True, and it means the call invokes undefined behaviour.

Since the previous declaration for
malloc was not a prototype, the compiler is required to assume it
takes an int for its only argument.

Misleading, although true in this case. The compiler is required to
assume that it takes whatever it is given. As the compiler has assumed
strlen returns an int it wll make the value of strlen(s)+1 an int as
well and so assume malloc takes an int. Had there been a correct
prototype for strlen in place then it would have been "legal" although
very bad practice. Well, legal if the return type of malloc had been
specified as void* instead of incorrectly being specified as char*.

Since malloc actually takes a
size_t which need not be an (unsigned) int, this invokes undefined
behavior.
True.

It is only the coincidence that char* and void* must have the same
representation that might prevent further undefined behavior. If your
compiler and run-time library treat void* special, such as returning
it in a unique register, that prevention just evaporated.

Why are you lying to the compiler and not including the headers with
the correct prototypes?

Because he is working from notes that pre-date the standard?

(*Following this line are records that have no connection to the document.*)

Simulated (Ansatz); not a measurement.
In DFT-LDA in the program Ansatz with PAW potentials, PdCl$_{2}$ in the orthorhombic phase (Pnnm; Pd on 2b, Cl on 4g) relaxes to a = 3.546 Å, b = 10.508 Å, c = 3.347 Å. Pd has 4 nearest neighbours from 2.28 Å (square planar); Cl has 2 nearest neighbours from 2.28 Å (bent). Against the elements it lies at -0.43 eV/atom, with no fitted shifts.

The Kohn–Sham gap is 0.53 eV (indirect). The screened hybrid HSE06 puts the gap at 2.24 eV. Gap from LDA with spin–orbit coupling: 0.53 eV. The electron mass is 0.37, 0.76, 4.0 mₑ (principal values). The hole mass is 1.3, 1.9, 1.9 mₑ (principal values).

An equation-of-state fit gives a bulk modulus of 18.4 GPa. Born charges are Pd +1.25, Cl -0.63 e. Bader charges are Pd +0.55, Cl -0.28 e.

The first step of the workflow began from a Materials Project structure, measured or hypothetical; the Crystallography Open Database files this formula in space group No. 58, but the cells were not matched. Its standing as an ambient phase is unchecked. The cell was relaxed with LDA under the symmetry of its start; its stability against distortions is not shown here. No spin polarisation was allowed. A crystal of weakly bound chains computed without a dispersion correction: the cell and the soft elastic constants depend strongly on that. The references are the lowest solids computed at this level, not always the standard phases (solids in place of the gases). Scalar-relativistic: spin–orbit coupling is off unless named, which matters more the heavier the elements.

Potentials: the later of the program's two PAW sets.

How are we supposed to explain them if you won't tell us what they
say?

Well, of you have probably explained a lot of the problems the compiler
was warning about

 

[Barry Schwarz]

Am I right in thinking that first standard promotions would apply, and
only then would the result be converted to size_t?

Since 42 is already an integer, what standard promotions are you
referring to? If the argument had been an expression with operators,
the final value of the expression would have been converted to size_t.
If the process of evaluating the expression required standard
promotions, they would be performed first. However, the expression
consisted of a single short int variable, then I don't believe the
standard promotions are needed to convert the short value to a size_t
value (n1124, section 6.3.1.1, footnote 48).


Remove del for email

 

[Keith Thompson]

[...]

Am I right in thinking that first standard promotions would apply, and
only then would the result be converted to size_t?

Since 42 is already an integer, what standard promotions are you
referring to?

[...]

Ahem. Yes, 42 is an integer, but the relevant point is that it's an
int. (int is one of several integer types.)

 

[pete]

[...]

Am I right in thinking that first
standard promotions would apply, and
only then would the result be converted to size_t?

Since 42 is already an integer, what standard promotions are you
referring to?

[...]

Ahem. Yes, 42 is an integer, but the relevant point is that it's an
int. (int is one of several integer types.)

But, there are no promotions
that would apply to an argument expression of type int,
prior to conversion to the parameter's type of size_t,
as in what Francine.Neary replied to:

"If you had declared it correctly as
void *malloc(size_t);
then a call like malloc(42) would implicitly convert the argument to
size_t -- and a call with a non-numeric argument would trigger an
error message."

 

[Keith Thompson]

[...]
Am I right in thinking that first
standard promotions would apply, and
only then would the result be converted to size_t?

Since 42 is already an integer, what standard promotions are you
referring to?

[...]

Ahem. Yes, 42 is an integer, but the relevant point is that it's an
int. (int is one of several integer types.)

But, there are no promotions
that would apply to an argument expression of type int,
prior to conversion to the parameter's type of size_t,
as in what Francine.Neary replied to:

[snip]

My point was that Barry was glossing over the disinction between 'int'
and 'integer'.